Undergraduate students pay a lot of money to be informed that people with high self-esteem are like sexually deviants, terrorists, violent criminals, and Hitler. (maybe we should add scientists with big claims and small samples to the list).

The problem is that this is not even true. Students who work with me on fact checking the textbook found this quote in the original article.

“There was no [!] significant difference in self-esteem scores between violent offenders and non-offenders, Ms = 28.90 and 28.89, respectively, t(7653) = 0.02, p > .9, d = 0.0001.”

Although the df of the t-test look impressive, the study compared 63 violent offenders to 7590 unmatched, mostly undergraduate student (gender not specified, probably mostly female) participants. So the sampling error of this study is high and the theoretical importance of comparing these two groups is questionable.

[the latest edition 13 from 2018 still contains the quote

How Many Correct Citations Could be False Positives?

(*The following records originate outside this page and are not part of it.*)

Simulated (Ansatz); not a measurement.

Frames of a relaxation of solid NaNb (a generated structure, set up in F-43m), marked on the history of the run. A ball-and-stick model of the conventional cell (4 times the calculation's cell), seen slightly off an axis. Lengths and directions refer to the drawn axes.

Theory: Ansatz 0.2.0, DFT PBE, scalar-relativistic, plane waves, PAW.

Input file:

Of course, the example above is an exception.  Most of the time a cited reference contains an empirical finding that is consistent with the textbook claim.  However, this does not mean that textbook findings are based on credible and replicable evidence.  Until recently it was common to assume that statistical significance ensures that most published results are true positives (i.e, not a false positive random finding).  However, this is only the case if all results are reported. It has been known since 1959 that this is not the case in psychology (Sterling, 1959). Jerry Brunner and I developed a statistical tool that can be used to clean up the existing literature. Rather than actually redoing 50 years of research, we use the statistical results reported in original studies to apply a significance filter post-hoc.  Our tool is called zcurve.   Below I used zcurve to examine the replicability of studies that were used in chapter 2 about the self.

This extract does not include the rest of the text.